[DTrace-devel] [PATCH 4/6] Implement switchrate-based consumer loop

Eugene Loh eugene.loh at oracle.com
Fri Feb 24 02:35:36 UTC 2023


On 2/23/23 21:18, Kris Van Hees wrote:

> On Thu, Feb 23, 2023 at 08:15:23PM -0500, Eugene Loh via DTrace-devel wrote:
>> Reviewed-by: Eugene Loh <eugene.loh at oracle.com>
>>
>> with comments.
>>
>> On 2/22/23 10:17, Kris Van Hees via DTrace-devel wrote:
>>> The switchrate option was not implemented in the BPF-based DTrace
>>> implementation.  And commit 96d4dfeb (" Eliminate obsolete dt_last*")
>>> removed the dtp->dt_lastswitch member from struct dtrace_hdl.  This
>>> patch brings dt_lastswitch back and implements the switchrate option
>>> as a way to limit the frequency of buffer polls.
>> The nomenclature is weird.  First, we refer to rates and intervals seemingly
>> interchangeably, even though they are opposite things (admittedly referring
>> to the same concept in some sense).  Also, we're no longer switching...
>> buffers or whatever.  So this is less a switchrate and more of a poll
>> interval.
>>
>> Also, using the "last" time is perhaps not as clean as using a "next" time.
>> So, instead of "lastswitch" how about a "nextpoll"?
> Blame the original designers of this code :)  99% of this is bringing back
> code that was there before.  And since this involves options that users can
> specify, we are kind of stuck with it (and the way the value can be specified
> actually shows that dual meaning - deliberately).

Okay, though it does feel like hijacking an old name for a new purpose.  
What will the documentation say is being switched?
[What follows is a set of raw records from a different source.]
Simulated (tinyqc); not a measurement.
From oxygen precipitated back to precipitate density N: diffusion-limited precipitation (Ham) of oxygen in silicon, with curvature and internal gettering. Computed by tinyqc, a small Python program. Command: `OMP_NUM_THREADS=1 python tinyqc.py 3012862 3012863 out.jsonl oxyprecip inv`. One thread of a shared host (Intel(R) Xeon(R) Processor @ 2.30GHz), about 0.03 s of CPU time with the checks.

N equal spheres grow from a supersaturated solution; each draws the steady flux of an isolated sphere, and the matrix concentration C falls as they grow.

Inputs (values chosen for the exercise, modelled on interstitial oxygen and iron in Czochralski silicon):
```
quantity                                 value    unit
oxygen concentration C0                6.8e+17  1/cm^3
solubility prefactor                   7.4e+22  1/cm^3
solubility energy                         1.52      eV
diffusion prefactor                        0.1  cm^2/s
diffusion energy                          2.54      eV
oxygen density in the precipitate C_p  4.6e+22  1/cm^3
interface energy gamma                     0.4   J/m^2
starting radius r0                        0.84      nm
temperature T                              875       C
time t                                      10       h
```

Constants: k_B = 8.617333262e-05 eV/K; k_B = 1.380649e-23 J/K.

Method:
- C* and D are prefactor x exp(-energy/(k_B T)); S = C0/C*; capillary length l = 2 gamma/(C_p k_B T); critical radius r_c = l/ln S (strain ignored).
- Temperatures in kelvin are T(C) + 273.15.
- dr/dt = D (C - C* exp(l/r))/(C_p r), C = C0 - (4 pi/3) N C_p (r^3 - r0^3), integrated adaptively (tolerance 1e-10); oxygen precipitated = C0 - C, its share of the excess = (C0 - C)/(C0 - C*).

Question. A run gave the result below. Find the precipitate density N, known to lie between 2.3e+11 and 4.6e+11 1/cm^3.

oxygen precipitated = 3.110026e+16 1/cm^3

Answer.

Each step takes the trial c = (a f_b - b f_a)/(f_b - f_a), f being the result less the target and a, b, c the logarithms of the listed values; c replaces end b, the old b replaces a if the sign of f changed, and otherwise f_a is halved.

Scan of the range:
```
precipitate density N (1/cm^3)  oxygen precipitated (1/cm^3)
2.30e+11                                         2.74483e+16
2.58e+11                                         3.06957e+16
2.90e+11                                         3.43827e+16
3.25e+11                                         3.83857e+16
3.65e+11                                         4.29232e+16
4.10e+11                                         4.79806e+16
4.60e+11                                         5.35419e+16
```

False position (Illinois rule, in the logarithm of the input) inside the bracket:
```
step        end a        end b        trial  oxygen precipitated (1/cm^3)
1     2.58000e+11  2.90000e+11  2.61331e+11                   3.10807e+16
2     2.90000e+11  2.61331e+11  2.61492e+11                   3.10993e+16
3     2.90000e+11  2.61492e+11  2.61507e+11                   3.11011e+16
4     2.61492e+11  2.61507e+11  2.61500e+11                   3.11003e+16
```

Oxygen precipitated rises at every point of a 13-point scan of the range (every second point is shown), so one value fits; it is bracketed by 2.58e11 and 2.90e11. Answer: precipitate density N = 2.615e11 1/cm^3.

>>> Signed-off-by: Kris Van Hees <kris.van.hees at oracle.com>
>>> ---
>>>    libdtrace/dt_consume.c | 30 +++++++++++++++++++++---------
>>>    libdtrace/dt_impl.h    |  1 +
>>>    libdtrace/dt_open.c    |  5 +++++
>>>    libdtrace/dt_work.c    |  1 +
>>>    4 files changed, 28 insertions(+), 9 deletions(-)
>>>
>>> diff --git a/libdtrace/dt_consume.c b/libdtrace/dt_consume.c
>>> index bc2c6285..1c2223be 100644
>>> --- a/libdtrace/dt_consume.c
>>> +++ b/libdtrace/dt_consume.c
>>> @@ -2986,20 +2986,28 @@ dtrace_workstatus_t
>>>    dtrace_consume(dtrace_hdl_t *dtp, FILE *fp, dtrace_consume_probe_f *pf,
>>>    	       dtrace_consume_rec_f *rf, void *arg)
>>>    {
>>> -	dtrace_optval_t		timeout = dtp->dt_options[DTRACEOPT_SWITCHRATE];
>>> +	dtrace_optval_t		interval = dtp->dt_options[DTRACEOPT_SWITCHRATE];
>> Why rename this?  The epoll_wait() man page calls this thing "timeout".
> Because its primary function is not to be a timeout but rather to be the
> interval between buffer retrievals.

What about the "bringing back old code" argument?  Plus, this is an 
argument to epoll_wait() where it is in fact a timeout.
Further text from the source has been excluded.